Abstract
The Java SE 7 release is the result of nearly five years of industry-wide development involving open review, weekly builds and extensive collaboration between Oracle engineers and members of the worldwide Java community via the OpenJDK project. Over the past year the OpenJDK community has continued to grow, including the addition of major vendors such as IBM and Apple. In June Oracle announced that the Java SE 7 Reference Implementation will be based entirely on the OpenJDK open source code.
The Java SE 7 release includes new features such as small language changes for improved developer productivity, a new Filesystem API, support for asynchronous I/O, a new fork/join framework for multicore performance, improved support for dynamic and script languages, updates to security, internationalization and web standards and much more.
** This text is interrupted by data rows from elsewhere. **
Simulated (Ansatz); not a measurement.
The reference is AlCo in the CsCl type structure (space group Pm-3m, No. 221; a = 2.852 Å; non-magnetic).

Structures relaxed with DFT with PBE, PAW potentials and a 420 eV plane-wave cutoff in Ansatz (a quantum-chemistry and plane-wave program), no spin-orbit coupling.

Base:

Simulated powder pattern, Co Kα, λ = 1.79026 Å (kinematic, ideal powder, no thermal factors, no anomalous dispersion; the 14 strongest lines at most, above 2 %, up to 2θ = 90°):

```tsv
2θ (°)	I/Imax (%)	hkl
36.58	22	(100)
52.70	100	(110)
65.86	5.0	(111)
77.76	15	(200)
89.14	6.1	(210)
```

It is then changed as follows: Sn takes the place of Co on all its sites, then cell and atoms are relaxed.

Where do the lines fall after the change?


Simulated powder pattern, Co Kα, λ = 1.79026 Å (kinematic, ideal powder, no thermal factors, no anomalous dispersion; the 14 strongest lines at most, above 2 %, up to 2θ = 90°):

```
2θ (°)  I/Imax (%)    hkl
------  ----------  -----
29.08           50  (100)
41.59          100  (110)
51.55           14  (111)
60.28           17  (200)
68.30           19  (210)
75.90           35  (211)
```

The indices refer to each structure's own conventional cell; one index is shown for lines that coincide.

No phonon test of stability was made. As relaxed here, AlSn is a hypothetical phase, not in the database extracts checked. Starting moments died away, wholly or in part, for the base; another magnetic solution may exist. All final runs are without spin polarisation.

In this session, we’ll provide an overview of the these new features and highlight the major improvements.
Slides
Bio
Scott Seighman is a Principal Sales Consultant with Oracle where his primary focus is architecting open solutions that span the computing landscape, from embedded devices to cloud architectures. Based in Cleveland, Scott is tasked with cultivating the technical staffs within Oracle’s Partner community through training, workshops, webinars, product evaluations, and demos. Prior to joining Oracle, Scott spent 12 years with Sun Microsystems as a systems engineer, promoting Java technologies (ME, SE, EE) throughout the Midwest.